Aetna Ins. Co. v. King

Decision Date24 August 1972
Docket NumberNo. P--359,P--359
Citation265 So.2d 716
PartiesAETNA INSURANCE COMPANY, a foreign corporation, Appellant, v. Leste M. KING, also known as Mrs. Fred W. King, Appellee.
CourtFlorida District Court of Appeals

Ernest W. Welch, of Isler, Welch, Bryant, Smith, Higby & Brown, Panama City, for appellant.

James A. Johnston, of Fitzgerald & Johnston, Pensacola, for appellee.

RAWLS, Judge.

Appellant, Aetna Insurance Company, appeals from a final judgment of $13,083.39 1 which was awarded to appellee, Mrs. Leste King, for losses she sustained when a building and its contents insured by Aetna were destroyed by fire. The decisive question on this appeal is whether at the time of the fire Mrs. King had an insurable interest in the destroyed building and its contents.
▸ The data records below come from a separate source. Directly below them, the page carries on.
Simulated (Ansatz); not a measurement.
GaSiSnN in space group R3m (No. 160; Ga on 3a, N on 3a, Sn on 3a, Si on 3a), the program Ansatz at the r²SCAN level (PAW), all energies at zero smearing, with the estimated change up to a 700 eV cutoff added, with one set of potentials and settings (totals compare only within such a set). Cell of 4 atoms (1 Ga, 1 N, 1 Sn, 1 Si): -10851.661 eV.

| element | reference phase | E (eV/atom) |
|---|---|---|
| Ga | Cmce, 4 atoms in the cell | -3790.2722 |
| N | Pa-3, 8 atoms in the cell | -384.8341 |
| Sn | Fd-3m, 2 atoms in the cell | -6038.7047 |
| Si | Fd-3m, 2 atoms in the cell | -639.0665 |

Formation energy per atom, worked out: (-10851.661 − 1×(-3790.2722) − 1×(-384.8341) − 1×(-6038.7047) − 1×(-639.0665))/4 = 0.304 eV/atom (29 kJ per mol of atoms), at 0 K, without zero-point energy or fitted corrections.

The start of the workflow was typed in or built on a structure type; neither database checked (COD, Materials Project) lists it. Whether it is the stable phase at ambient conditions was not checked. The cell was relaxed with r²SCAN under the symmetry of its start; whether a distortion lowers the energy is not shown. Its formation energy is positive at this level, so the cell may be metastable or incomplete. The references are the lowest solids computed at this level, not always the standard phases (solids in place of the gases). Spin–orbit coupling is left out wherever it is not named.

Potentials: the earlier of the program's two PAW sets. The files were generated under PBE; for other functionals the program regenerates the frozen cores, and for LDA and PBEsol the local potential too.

Prior to October of 1964 Mrs. King and her husband were owners in fee simple 2 of real property in Sneads, Florida, upon which was located a concrete block building in which the Kings operated a grocery store. During the early months of 1964 Mr. and Mrs. King were both in a declining state of health which prohibited them from devoting the necessary attention to their grocery business. On October 12, 1964, Mr. and Mrs. King conveyed the real property in fee simple to their daughters, Freida K. Nichols and Gay K. Kinard.

For the next several years the daughters and their husbands cared for the Kings and helped run the grocery store. The proceeds from the store were placed in a special bank account and expended to meet the needs of the Kings.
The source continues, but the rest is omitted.